The most surprising people keep turning up here :-)

On Sun, 24 Aug 2003 wpc dcs.gla.ac.uk wrote:

Quoting Stefan Merten <smerten oekonux.de>:
 > 
Since technology helps and encourages them, as the barriers to
prevent their free spread fall with the Internet, it is
necessary to invent legal barriers to create property and value
where it is not possible to establish them naturally.

On the German list some weeks ago Sabine stressed that all scarcity is
not naturally. Particularly today, where the productivity is as high
as never before this is true even for material goods. I'm sure at
least in the industrialized countries everyone could have a good
living if not money would prevent that.

There is a difference which is obscured by using the term scarcity.
All commodities require labour to produce or reproduce them. 
The labour required tends to be roughly proportional to the
market price of the commodities.

With information commodities however, the labour required to
produce them is significantly lower than their market prices
divided by the monetary equivalent of labour. The difference,
arises due to the goods selling above their value - a form of
absolute rent, to use an analogy with Marx's analysis of the
non-Ricardian form of ground rent.
 
Paul Cockshott

Oh, this is an argument we've been round here before. Now I have a new
victim I'll have another go ;-)

I think there is a valid argument that software has no value at all
(on this list, Stefan Meretz has previously taken the same position you
state above, which also seems to be the standard position on ope-l;
Andre' Gorz's new book seems to agree with me, and I'm told some of the
Krisis group may as well, though I haven't read any of them).

From a Marxian point of view, as far as I am aware Marx never discussed
design costs or other non-recurrent costs as explicitly adding value to
products; and all his arguments in the Grundrisse on the role of
scientific inputs to production seem to point the other way, as being
incompatible with measurement by labour time, and hence with value. This
is the argument followed by Gorz, L'Immateriel, to say (p.34): "The
heterogeneity of the so-called 'cognitive' work activities, of the
immaterial products they create, and of the capabilities and know-hows
they imply, make the value of both the labour power and the products
themselves non-measurable".
  
From a non-marxian point of view there are the recent arguments of Boldrin
and Levine (www.dklevine.com) that software development costs are not
fixed but sunk costs. I don't understand enough marginalist economics to
follow all their argument, but one of their conclusions is that the
justification of copyright and patent law as necessary to recoup initial
costs is pure propaganda based on the mistaken assignment of programming
and related costs to recurrent fixed costs rather than sunk costs. On the
other hand they then say that the marginal costs of programs etc is not
zero, only close to zero, and it is the small marginal cost that needs to
be recouped, not the sunk cost. Translating this back into marxist terms,
a program has no more value than a theorem, but a CD of software has
some small value based on the labour needed to create it. 

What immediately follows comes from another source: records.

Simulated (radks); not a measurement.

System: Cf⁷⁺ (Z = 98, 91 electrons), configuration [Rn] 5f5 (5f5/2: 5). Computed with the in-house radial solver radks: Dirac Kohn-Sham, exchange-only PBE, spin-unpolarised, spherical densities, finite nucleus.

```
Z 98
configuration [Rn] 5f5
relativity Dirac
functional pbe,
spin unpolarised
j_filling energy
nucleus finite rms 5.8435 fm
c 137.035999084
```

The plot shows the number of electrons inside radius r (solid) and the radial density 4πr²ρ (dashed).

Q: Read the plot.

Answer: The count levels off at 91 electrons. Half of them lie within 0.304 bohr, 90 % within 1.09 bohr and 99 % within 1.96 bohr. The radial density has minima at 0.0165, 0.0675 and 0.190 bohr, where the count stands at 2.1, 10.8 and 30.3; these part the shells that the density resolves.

The argument on whether software has value isn't totally abstract: I
believe about 6% of the US economy is prepackaged software; if it
has value, then this is an addition to the total value generated by
the economy, and some proportion of it is additional surplus value
(ie. growth of the packed software industry can keep the profit rate
up); if it has no value, then the profits of Microsoft etc are simply
based on hijacking surplus value from other sectors of the economy.

Please tell me whether this is complete gibberish or is actually 
arguable.. you can see I'm no economist!